Kate DiCamillo's coming-of-age: 'Winn-Dixie' author follows unusual path to literary success
When Kate DiCamillo was in her 20s (not that long ago), she told everyone she was a writer. At least she thought she was a writer. In fact, she knew she was. But there was a problem: she hadn't written anything. After graduating from the University of Florida with a degree in English, she got jobs at Circus World and Disney World, where she worked the ride lines. She also called bingo at a children's camp. "At the time I thought I was going nowhere," admits the critically acclaimed author. "Now I can see there was a pattern." When she relocated from her home in Florida to Minnesota and took a position at a children's bookstore, the pattern working with kids really began to materialize, and her dream of being an author soon came to fruition. "I finally realized that I actually needed to write something to become a 'writer,'" says DiCamillo, "so I started writing short stories."
As a Southerner far from home, the first frigid winter in Minnesota took its toll on the author. "I was homesick and couldn't afford to go home," she remembers, "and it was the first time I didn't have a dog." Out of this experience came the idea for her first book, Because of Winn-Dixie (2000). The story of a lonely little girl named Opal who adopts Winn-Dixie, a muddled mutt with a loving heart, the book set in sunny Florida won a Newbery Honor and climbed onto The New York Times bestseller list. DiCamillo's next effort, The Tiger Rising (2001), was based on a character she had written about in one of her short stories. Rob Horton, a 12-year-old mourning the death of his mother, makes an amazing discovery: there's a tiger in the woods behind the Kentucky Star Motel, where he and his father live. The magical creature opens up new possibilities in Rob's life, including a friendship with a feisty, dark-eyed girl named Sistine. Another critical success for DiCamillo, The Tiger Rising was a National Book Award Finalist and a Book Sense 76 selection.
Her latest book for young readers came about in an entirely different way. The Tale of Despereaux was inspired by the son of one of DiCamillo's closest friends. "He wanted a story about an unlikely hero," recalls DiCamillo, "and the hero had to have exceptionally big ears." She tried to explain to the boy that characters don't just materialize on demand; they have to exist as ideas in the writer's head in order to work. But over the next few months, as she thought about the request, something clicked for DiCamillo. Three years later, The Tale of Despereaux was complete. The novel's mouse-hero, Despereaux Tilling, has fallen in love with a human, the beautiful Princess Pea, whose family owns the castle he calls home. But the romance is thwarted by his father, and Despereaux is soon imprisoned in a dank dungeon. To the mouse's magical story, DiCamillo adds the adventures of the castle's other inhabitants, including a rat named Chiaroscuro, and Miggery Sow, a young servant girl who dreams of becoming a princess. With its old-fashioned, fairy tale qualities and whimsical pencil drawings by Timothy Basil Ering, the book is definitely a departure for DiCamillo, but one readers are sure to love.

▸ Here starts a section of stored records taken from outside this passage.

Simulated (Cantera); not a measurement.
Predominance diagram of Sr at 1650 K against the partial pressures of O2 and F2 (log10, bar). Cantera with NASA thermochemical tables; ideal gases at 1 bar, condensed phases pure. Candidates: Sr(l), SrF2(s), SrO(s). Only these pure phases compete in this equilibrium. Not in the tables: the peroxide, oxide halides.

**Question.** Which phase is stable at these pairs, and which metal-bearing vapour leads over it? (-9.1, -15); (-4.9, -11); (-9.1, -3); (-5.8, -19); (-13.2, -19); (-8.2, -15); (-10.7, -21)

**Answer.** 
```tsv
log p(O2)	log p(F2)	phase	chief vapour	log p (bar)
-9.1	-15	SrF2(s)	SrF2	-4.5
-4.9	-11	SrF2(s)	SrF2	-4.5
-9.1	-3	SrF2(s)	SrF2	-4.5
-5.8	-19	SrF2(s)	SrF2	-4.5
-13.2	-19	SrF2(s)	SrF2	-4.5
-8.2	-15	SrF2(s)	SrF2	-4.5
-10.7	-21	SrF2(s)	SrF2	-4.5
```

Her next project, a picture book, is already in the works. Nowadays, though, the popular author has a new responsibility answering mail from fans. "It's thrilling when a kid writes you," she says, "and it breaks my heart to think they would take the time to write and get nothing back." As for future children's novels, DiCamillo promises there will be more. "I'm at the mercy of whatever character comes into my head," she explains. "Every day I get up and write two pages and only two pages. It's an easy goal that I know I can do, whether I'm working on a book or not." More importantly, it ensures that this former Disney World employee and bingo caller will continue to prove her claim that she really is a true, honest-to-goodness writer not that any of her readers ever thought differently.
Heidi Henneman writes from San Francisco.